I have always been curious while reading novels how the characters mentioned in them would look in reality. Imagining an overall persona is still viable, but getting the description to the most profound details is quite challenging at large and often has various interpretations from person to person. Many at times, I end up imagining a very blurry face for the character until the very end of the story. It is only when the book gets translated into a movie, that the blurry face gets filled up with details. For instance, I could never imagine the exact face of Rachel from the book ‘The girl on the train’. But when the movie came out (click for trailer), I could relate with Emily Blunt’s face being the face of Rachel. There must be a lot of efforts that the casting professionals take for getting the characters from the script right.
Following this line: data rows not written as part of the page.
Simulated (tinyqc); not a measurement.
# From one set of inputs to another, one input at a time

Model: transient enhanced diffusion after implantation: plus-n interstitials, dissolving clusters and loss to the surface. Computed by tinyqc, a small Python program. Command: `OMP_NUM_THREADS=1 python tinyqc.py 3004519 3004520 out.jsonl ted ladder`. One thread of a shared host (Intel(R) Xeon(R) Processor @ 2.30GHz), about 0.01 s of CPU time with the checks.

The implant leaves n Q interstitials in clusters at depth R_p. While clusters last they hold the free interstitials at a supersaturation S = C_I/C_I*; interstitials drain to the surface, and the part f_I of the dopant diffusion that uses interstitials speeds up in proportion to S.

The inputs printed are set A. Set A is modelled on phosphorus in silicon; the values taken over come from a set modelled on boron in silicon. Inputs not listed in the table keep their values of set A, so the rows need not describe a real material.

This problem inspired me and incentivized me to find a solution for it. Thereafter began a search through the deep learning research literature for something similar. Fortunately, there is abundant research done for synthesizing images from text. Following are some of the ones that I referred to.
- https://arxiv.org/abs/1605.05396 “Generative Adversarial Text to Image Synthesis”
- https://arxiv.org/abs/1612.03242 “StackGAN: Text to Photo-realistic Image Synthesis with Stacked Generative Adversarial Networks”
- https://arxiv.org/abs/1710.10916 “StackGAN++: Realistic Image Synthesis with Stacked Generative Adversarial Networks”
After the literature study, I came up with an architecture that is simpler compared to the StackGAN++ and is quite apt for the problem being solved. In the subsequent sections, I will explain the work done and share the preliminary results obtained till now. I would also mention some of the coding and training details that took me some time to figure out.
The data used for creating a deep learning model is undoubtedly the most primal artefact: as mentioned by Prof. Andrew Ng in his deeplearning.ai courses, “The one who succeeds in machine learning is not someone who has the best algorithm, but the one with the best data”. Thus, my search for a dataset of faces with nice, rich and varied textual descriptions began. I stumbled upon numerous datasets with either just faces or faces with ids (for recognition) or faces accompanied by structured info such as eye-colour: blue, shape: oval, hair: blonde, etc. But not the one that I was after. My last resort was to use an earlier project that I had done natural-language-summary-generation-from-structured-data for generating natural language descriptions from the structured data. But this would have added to the noisiness of an already noisy dataset.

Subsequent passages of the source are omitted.